Monday, November 25, 2024

Freshworks takes a calculated risk. Will it work?

On 1 May, founder-CEO Girish Mathrubootham moved on to become the executive chairman while Dennis Woodside, who was serving as the president, was named the new chief executive. The stock fell on the news, from $18.25 to $14.67, and has subsequently traded below the $14 mark.

As explained by Mathrubootham in a note to the “Freshworks kudumba” (Tamil for family), he will focus “on our long-term product vision and AI, spending more time with our teams in India”, while Woodside has said he will “drive the execution of the business we have now” and look after short-term targets.

This seems like a calculated gamble by a company that has run up against poor macro-economic conditions and also faces a shift in the technology, with artificial intelligence coming into the picture. 

Freshworks, which started as Freshdesk in Chennai some 14 years ago, is one of India’s leading SaaS (software-as-a-service) outfits. It offers cloud-based customer service software.

The San Mateo-headquartered firm listed on Nasdaq in September 2021, raising $1.03 bn in its IPO. Prior to that, it already had marque investors like Tiger Global, Accel, CapitalG and Sequoia Capital India backing it. The stock was offered at $36 per share, and hit a peak valuation of $50.25 in October 2021 before gradually sliding down.

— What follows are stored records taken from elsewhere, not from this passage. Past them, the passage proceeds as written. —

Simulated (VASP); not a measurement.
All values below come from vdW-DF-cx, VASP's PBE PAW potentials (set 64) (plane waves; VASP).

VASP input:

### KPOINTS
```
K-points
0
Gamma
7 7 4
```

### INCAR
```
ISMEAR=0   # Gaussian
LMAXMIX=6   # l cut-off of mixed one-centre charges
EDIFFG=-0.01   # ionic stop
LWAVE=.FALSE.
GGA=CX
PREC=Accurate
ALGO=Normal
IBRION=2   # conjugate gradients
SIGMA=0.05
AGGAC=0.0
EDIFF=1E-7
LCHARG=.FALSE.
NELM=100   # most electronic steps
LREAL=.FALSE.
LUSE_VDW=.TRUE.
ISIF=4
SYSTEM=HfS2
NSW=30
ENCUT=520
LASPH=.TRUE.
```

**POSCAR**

Freshworks’s current market capitalisation is about $4.26 billion. It reported a revenue of $596 million for 2023 with a net loss of $137 million (the company follows a January-December financial year). This was an improvement on 2022, when Freshworks had a net loss of $232 million on revenue of $498 million. The company has about 4,900 employees, and caters to more than 60,000 companies of all sizes.

Also read: Investors may find Dennis Woodside a better chief for Freshworks

Freshworks’ March-quarter results show a 3% sequential rise in revenue, while it narrowed its loss to $23 million from a loss of $28 million in the December quarter. The company has projected that its revenue in 2024 will hit the band between $695 million and $705 million, with year-on-year growth of 17-18%, slightly lower than the 18-19% revenue growth the company had projected in February. 

Non-GAAP operating profit jumped to $21.8 million in the March quarter from $3.9 million in the corresponding year-ago period. Non-GAAP operating profits exclude expenses such as stock-based compensation, payroll taxes on employee stock transactions, and amortization of intangibles. The ESOP compensations would be the major item among these for a company like Freshworks.

Freshworks targets hitting the $1 billion revenue mark by 2026, which might be achievable. Apart from the transition in the C-suite, Freshworks also announced the acquisition of Device42, an American IT-management firm, for $230  million. This could help accelerate its growth curve.

However, in March, the Freshworks board cancelled an award of 6 million shares to Mathrubootham, which was scheduled to be given in tranches until 2029, on the basis of specific share price targets being hit. It said the company had hit hurdles due to macro-economic conditions “entirely outside the control of the company’s leadership”. Mathrubootham continues to hold a stake of 4.3% in the company.

Apart from normal cyclical slowdowns, all SaaS businesses now have to reckon with the new threat of AI-based tools. While Freshworks is already offering some of these, the competition in this space is intense.

One key factor to consider may be the composition of Freshworks’ customer-base. More than 51,000 clients are small and medium-sized businesses (SMBs), defined as companies with no more than 250 employees. This segment is the biggest target audience for a transition to off-the-shelf AI-based tools. Big companies with specific needs may look for customised solutions, whereas SMBs will be happy with generic AI-based products.

Mathrubootham is seen in SaaS circles as a visionary, and an inspirational leader with a nose for developing and marketing great products. He needs to do this and it would be natural for him to return to his roots in Chennai and seek the AI talent that could help do this. It would be difficult for him to focus on this while fronting a Nasdaq-listed company with the demands of day-to-day running. 

According to company insiders, including both the men at the top, Woodside was brought in 18 months ago to play precisely that role of day-to-day management, and the transition may not have been a surprise within the “kudumba”.

It is, of course, a risk because both men have to hit the ground running in their new roles, and investors and customers have to be comfortable as well. However, it appears to be a calculated risk. Freshworks needs to develop an AI-based product portfolio, and Girish Mathrubootham is the obvious person to do this. If he has to step sideways in order to do this, well so be it.